It is perhaps no accident that Rishi Sunak has rushed out his proposal for a cap on migrant workers and their dependants the day after Nigel Farage announced that he was taking over as leader of Reform UK. But you wonder how many votes there really are in a migration cap when Farage is already out there promising to reduce net migration to zero – a new interpretation of net zero, if you like. If you don’t like migration at all, Reform UK would seem to be your obvious choice. If, on the other hand, you are offended by illegal migration while accepting the argument that employers need the right to recruit some overseas workers, then the Tory policy announced today doesn’t seem quite right, either.

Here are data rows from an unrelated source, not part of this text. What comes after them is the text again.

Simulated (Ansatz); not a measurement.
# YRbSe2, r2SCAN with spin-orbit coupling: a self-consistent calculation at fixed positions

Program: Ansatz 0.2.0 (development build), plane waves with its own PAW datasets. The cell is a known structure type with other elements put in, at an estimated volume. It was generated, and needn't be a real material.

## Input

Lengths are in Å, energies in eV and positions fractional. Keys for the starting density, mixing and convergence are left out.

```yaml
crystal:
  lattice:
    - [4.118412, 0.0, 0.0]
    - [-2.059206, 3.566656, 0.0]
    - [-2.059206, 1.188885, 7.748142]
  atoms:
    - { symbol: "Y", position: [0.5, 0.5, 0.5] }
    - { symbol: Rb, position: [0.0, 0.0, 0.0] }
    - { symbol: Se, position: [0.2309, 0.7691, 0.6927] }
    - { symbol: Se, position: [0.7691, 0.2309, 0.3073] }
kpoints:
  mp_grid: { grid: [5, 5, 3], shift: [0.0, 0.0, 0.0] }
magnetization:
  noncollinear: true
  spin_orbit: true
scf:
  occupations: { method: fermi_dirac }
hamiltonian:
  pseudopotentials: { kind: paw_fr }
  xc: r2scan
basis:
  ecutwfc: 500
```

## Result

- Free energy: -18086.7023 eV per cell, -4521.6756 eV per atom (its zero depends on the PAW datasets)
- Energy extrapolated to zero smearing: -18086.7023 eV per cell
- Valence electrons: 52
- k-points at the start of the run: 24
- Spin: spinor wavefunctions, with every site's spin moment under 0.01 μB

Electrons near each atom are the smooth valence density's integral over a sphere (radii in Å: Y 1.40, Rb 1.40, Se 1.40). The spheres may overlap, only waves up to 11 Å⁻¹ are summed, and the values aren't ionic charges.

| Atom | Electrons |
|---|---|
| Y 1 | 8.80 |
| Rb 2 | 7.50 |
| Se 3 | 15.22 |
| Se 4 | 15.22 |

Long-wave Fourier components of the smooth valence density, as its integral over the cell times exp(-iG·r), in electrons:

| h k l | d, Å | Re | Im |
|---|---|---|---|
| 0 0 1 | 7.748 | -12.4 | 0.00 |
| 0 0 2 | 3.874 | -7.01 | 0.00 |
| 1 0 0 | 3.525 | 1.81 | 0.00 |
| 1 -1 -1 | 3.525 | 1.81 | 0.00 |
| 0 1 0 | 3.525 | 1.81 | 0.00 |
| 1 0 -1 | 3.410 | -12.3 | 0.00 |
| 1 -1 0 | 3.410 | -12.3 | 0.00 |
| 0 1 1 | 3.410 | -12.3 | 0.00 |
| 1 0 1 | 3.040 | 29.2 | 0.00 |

A better target for the Tories would be to focus on the kind of migration that really does upset people
The problem with a migration cap is how and when do you draw the line. Do you start each year liberally handing out work visas then suddenly stop when you reach the cap – so, that if, say, the NHS desperately needs a radiographer later in the year it will be forbidden from bringing one into the country? The Conservatives used to be in favour of a points-based migration system, which doesn’t set a finite limit but that favours migrants with particular skills. Trouble is, that is the system that we are supposed to have already – the system that Boris Johnson’s government introduced after Brexit. Only it doesn’t seem to have reduced migration, as it was supposed to – on the contrary we have had record levels of net migration over the past couple of years.
The migration cap announced today applies only to work visas. It does not apply to overseas students, which have been a big factor in the recent surge in migration. Neither does it do anything to counter the abuses of the asylum system and the Human Rights Act, which are the real focus of public anger. The Conservatives are promising a separate cap on asylum-seekers, but today’s announcement does not cover it.
If you look at the raw migration figures, you rapidly reach the conclusion that no government can make much of an impact on net migration without reducing work and study visas. In the year to the end of March, 605,000 foreign nationals came to Britain to work, 562,000 to study, while 79,000 family visas were granted. There were 87,000 applications for asylum (to judge by recent years around two thirds of these will go on to be granted) and 96,000 people were admitted through ‘safe and legal (humanitarian) routes’. This would include, for example, Ukrainians granted the right to stay in Britain.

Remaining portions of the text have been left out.